1. What changes –if any, did you make from the Australian version to the American version?
The changes were minimal on the whole. Obviously we changed around the Australian spelling to fit with American. Then there were some interesting changes to terminology that is different between countries - things like sneakers vs. trainers, or coffee machine vs. espresso machine, cookies vs. biscuits. The editors were very thorough in ensuring the terminology was correct for the US market.
We also changed around some of the school references so it correlated more with the American school year and vacation periods.
On top of that, I was given the opportunity to add a couple of lines here and there that I'd had enough time to reflect on and decide would better the story. It was fabulous to have that chance, and likewise, my editors highlighted one or two scenes that they wanted to have an additional line added or taken out.
2. Are there any differences between the way Australia and American promote books; and if so what do you like or dislike about them?
Actually, it is pretty similar. Books, on a worldwide level are in a state of constant development. Publishers and authors have the opportunity at the moment to be part of new and exciting projects that involve ebooks and digital advancements. I think the key to promoting any book is to embrace these new elements whilst respecting the tradition of books we all love, and go for it.
I've been really lucky to have amazing publishers and publicists within both countries. The difference is probably more to do with scale. Australian population vs. American population is quite different. Sourcebooks in the US have been absolutely incredible and since I am not physically there - we've had to work around that together. The solution has been to partake in a lot of online development - which is really where most of the YA focus is anyway - and to have author videos etc produced. I'll be over in the US later in the year and am looking forward to having a chance to visit as many cities as possible then!

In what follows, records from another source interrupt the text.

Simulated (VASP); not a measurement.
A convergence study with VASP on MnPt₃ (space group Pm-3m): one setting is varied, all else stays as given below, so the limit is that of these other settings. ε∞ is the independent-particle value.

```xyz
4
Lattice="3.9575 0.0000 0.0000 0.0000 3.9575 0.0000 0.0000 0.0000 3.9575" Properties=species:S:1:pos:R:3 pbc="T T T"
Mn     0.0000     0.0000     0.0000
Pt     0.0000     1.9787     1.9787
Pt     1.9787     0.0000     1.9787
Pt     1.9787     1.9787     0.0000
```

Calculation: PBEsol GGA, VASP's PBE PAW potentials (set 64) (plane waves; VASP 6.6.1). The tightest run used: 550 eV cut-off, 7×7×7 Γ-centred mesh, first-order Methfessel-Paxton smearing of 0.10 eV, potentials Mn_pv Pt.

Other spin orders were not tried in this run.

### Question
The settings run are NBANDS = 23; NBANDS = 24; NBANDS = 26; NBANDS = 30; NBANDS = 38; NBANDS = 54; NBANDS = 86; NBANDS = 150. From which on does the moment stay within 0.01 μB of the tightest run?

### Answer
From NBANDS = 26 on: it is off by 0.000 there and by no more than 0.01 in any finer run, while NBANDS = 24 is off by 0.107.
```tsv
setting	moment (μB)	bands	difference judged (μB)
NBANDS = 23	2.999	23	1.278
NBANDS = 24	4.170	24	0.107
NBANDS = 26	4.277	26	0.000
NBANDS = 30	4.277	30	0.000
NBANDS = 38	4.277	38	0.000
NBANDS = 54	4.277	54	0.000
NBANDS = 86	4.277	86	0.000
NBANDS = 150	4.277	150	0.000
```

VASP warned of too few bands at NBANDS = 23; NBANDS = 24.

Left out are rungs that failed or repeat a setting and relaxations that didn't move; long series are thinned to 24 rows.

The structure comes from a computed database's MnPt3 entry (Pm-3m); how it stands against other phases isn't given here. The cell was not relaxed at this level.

3. Violet believes she has found the love of her life at 17- do you believe it’s possible to find your true love at a young age?
Given that I met the man I've now been married to for 11 years at the age of 17, I'd have to say ... absolutely. Age doesn't define our capacity to love.
4. How did Sourcebooks come across Embrace?
My publishers in Australia sent the manuscript to Sourcebooks to consider for US publication. Leah - my amazing editor - was on the hunt for YA potential and so took a look at it. She explained to me that the covering letter had gone missing, so when she started reading it she wasn't sure what it was all about. She started reading on her way home on the subway and ended up missing her stop. Not good for her at the time, but great for me!
5. What has been your favorite read this year?
I tend to steer clear of YA books that a on similar subject matter as my own, so I have been reading quite a lot of magic and dystopian. I thought Divergent, by Veronica Roth, lived up to the hype. Where She Went, by Gale Foreman, made me cry - it was beautiful. And, though it wasn't this year, I'll always be a fan of Maria V. Snyder's, Study Series.
6. Favorite place to write?
Serious work is always best achieved by locking myself into my office (which is actually the dining room at home), scene details can be more interesting to write out and about - I have a few local coffee shops I haunt. In truth, anywhere that coffee is plentiful and my mind is feeling cooperative!